"A vast image out of Spiritus Mundi
Troubles my sight: somewhere in sands of the desert
A shape with lion body and the head of a man,
A gaze blank and pitiless as the sun,"(from) The Second Coming W. B. Yeats
Basic Information
The sphinx (also sphynx) is a class of composite monster found in Greek and Egyptian mythology, consisting of the body of a winged lion with a human head. Creatures with the same body, but the heads of other species are occasionally depicted in statuary and other art and may be considered sphinxes by analogy … other animal bodies with human heads need to seek their own classification. The manticore, however, despite being a lion (or other big cat) body with a human face is not generally considered a sphinx. There are also the occasional fringe cases - typically unique creatures like Amnit the Devourer that are sphinx like but not sphinxes.

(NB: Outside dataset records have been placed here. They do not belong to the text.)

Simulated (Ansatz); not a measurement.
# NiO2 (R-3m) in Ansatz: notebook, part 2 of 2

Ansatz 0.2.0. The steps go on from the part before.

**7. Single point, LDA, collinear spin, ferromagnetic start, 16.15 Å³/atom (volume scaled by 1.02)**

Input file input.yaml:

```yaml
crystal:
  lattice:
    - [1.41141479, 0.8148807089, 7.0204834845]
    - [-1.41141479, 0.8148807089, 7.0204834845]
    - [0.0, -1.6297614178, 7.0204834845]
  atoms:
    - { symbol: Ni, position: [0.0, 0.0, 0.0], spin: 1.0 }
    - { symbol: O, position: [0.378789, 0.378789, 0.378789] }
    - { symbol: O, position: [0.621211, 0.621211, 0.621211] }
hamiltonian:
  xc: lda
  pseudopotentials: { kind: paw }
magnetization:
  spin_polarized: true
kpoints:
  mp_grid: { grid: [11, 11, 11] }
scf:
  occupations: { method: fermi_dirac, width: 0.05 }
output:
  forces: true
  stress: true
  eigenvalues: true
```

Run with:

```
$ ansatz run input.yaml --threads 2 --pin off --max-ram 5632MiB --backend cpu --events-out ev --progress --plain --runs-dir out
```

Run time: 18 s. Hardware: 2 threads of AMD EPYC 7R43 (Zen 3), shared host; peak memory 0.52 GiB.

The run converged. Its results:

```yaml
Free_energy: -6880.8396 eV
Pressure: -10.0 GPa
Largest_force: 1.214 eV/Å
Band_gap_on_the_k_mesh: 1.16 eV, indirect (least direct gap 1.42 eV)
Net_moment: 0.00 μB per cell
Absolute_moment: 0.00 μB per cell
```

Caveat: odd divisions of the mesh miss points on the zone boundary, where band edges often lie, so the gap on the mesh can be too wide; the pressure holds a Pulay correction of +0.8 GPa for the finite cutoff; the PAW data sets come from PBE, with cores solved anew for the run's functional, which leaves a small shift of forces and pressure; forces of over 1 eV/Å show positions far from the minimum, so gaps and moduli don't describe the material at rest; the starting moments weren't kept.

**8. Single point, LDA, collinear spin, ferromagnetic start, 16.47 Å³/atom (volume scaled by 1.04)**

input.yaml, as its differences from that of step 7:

To the Greeks, the sphinx had a woman's head and was a predatory creature that forced travellers to answer a riddle and killed those that answered wrongly (the name, out of interest, is related to the Greek word sphingo meaning "to tighten" or, in context, "to strangle"), making her most famous appearance in the play Oedipus Rex. The Egyptian sphinx, by contrast, takes its prototype from the Great Sphinx of Giza and is a taciturn guardian of sacred places with a male face. Both could easily be the same species and presumably, the Greek Sphinx's habit of disputing a public highway could be seen as a deviant form of guarding behaviour. The Greek sphinx was also a unique monster, whereas the Egyptians depicted rows on rows of the things as doorway statues and along processional ways. Herodotus noted ram-headed sphinxes (which he called Criosphinxes) and hawk-headed ones he called Hieracosphinxes, but these, as above, appear to be art rather than legend - the two mythic originals are referred to as gynosphinx (the female) and androsphinx (the male).
The Cthulhu mythos tends to associate the sphinx, and many other Egyptian entities, with Nyarlothotep, of whom the less is said the better. The sphinx, as commonly depicted, was also suggested to be merely an extremity of something much larger and less appealing.
Sources
Game and Story Use
- Said to be better off avoiding the camel at certain times of year.
- "That RPG" has had endless fun making sphinxes with the heads of all sorts of things.
- Drifting out of sphinx territory, but switching up the lion for another big cat might be interesting - perhaps including mayincatec versions with human head on the body of a jaguar with garish parrot wings?
- Guarding and riddling may be normal sphinx behaviour - but you may want to think of more than one riddle, and to make the sphinx a serious threat if the PCs get it wrong, argue or try to cut the knot from the beginning.
- The sphinx as taciturn guardian might make them excellent keepers of esoteric libraries.